SIMON WU: Yeah. It’s partly because I started out writing about art. I wasn’t a heavy creative writing person, and I don’t really write about myself ever. Many of the pieces [in my book] came out of writing about artworks or cultural works through the personal. Now, I think that the book has kind of cured me. For a long time, if I set out to write an essay about myself, I would have no words. There would be nothing. But the deeper I dig into someone else’s work, usually I end up having to look back on myself more.

KWAK: Yeah, they can channel your thinking in unexpected ways.

WU: Definitely. It’s like a prompt.

KWAK: You also talk a lot about scrambling signs and finding new ways of seeing cultural products that are densely constructed. There’s a part I loved when you were writing about CFGNY’s exhibition, which displayed DIY versions of high-fashion accessories, like a pair of briefs made in Vietnam with the label CALLVIM KERNEL, and they were allegedly worn by an Instagram influencer named Franky. You’re like, “We don’t know who Franky is, but how many people do these briefs put us in touch with?” The lens you view the world through has a sort of joy or buoyancy, which I found refreshing in a discourse that’s often so steeped in stereotypes.
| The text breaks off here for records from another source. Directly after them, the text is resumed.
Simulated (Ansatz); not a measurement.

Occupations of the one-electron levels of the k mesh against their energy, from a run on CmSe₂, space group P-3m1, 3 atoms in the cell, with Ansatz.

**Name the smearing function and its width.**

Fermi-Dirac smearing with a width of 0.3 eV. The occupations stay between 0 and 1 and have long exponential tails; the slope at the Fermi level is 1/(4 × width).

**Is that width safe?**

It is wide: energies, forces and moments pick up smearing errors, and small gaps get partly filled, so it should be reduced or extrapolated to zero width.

WU: Aw, that’s so sweet. I wrote it because I want to talk about a lot of these questions. They were things that felt self-evident amongst me and my friends, but I had never seen them put on paper anywhere.

KWAK: Yeah, that’s so relatable. In your first essay, you return to the metaphor of the home, which a lot of Asian American writers find material in. You describe immigrant parents as “architects of mobility,” actively constructing new universes. Hoarding habits are likened to “drinking from the bountiful rain of capitalism when others seem to be ignoring it.” And at one point, you’re just like, “Capitalism is fun and convenient.” It’s really interesting.

WU: I think that’s true. Going into the first essay, I was thinking about the genre of Asian American personal essay where there’s almost a set of topics that people write about. But I think there’s a way to talk about it that’s not cliche or too Asian American-core.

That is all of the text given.